Most of these adversarial attacks can also be transformed into real-world attacks [68], which confer a big issue as well as a security risk for current neural networks’ applications. Despite the existence of many variants of defences to these adversarial attacks [920], ‘no known learning algorithm or procedure can defend consistently’ [2126]. This shows that a more profound understanding of the adversarial algorithms is needed to formulate consistent and robust defences.

Several works have focused on understanding the reasoning behind such a lack of robust performance. It is hypothesised in [9] that neural networks’ linearity is one of the main reasons for failure. Other investigation by [27] shows that with deep learning, neural networks learn false structures that are simpler to learn rather than the ones expected.

Moreover, researches by [28, 29] unveil that adversarial attacks are altering where the algorithm is paying attention. In [30], it is discussed that an adversarial sample may have a different interpretation of learned features than the benign sample. The authors show that learned features of adversarial samples are remarkably similar to different images of different true-class and links adversarial robustness to features learned by deep neural networks.

1.1 Overview

This article tries to open up a new perspective on understanding adversarial algorithms based on evaluating the transferability-of-features of In-Distribution classes to Out-of-Distribution classes. We do this by verifying that this transferability is indeed linked with the adversarial attacks and defences for neural networks. Specifically, we propose a methodology loosely based on Zero-Shot Learning entitled Raw Zero-Shot for evaluating this transferability.

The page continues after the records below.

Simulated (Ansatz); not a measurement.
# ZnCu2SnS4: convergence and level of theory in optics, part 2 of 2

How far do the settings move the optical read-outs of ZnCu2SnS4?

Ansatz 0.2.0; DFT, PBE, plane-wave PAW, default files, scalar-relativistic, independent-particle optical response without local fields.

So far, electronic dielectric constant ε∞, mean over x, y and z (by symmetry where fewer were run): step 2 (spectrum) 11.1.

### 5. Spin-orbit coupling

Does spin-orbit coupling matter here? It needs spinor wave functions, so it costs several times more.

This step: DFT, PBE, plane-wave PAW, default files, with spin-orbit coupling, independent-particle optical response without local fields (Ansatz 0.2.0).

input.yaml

We conduct experiments over the soft-labels of an Out-of-Distribution class to assess the transferability-of-features for various classifiers. This is based on the hypothesis that, if a classifier is capable of learning useful features, an Out-of-Distribution class would also be associated with some of these features learned from In-Distribution classes (Amalgam Proportion) (Fig 1).

Fig 1. Illustration of Raw-Zero Shot methodology using transferability-of-features.

In the figure, the unknown class (Giant Panda) is represented as a combination of known classes (Bear, Bird, and Zebra).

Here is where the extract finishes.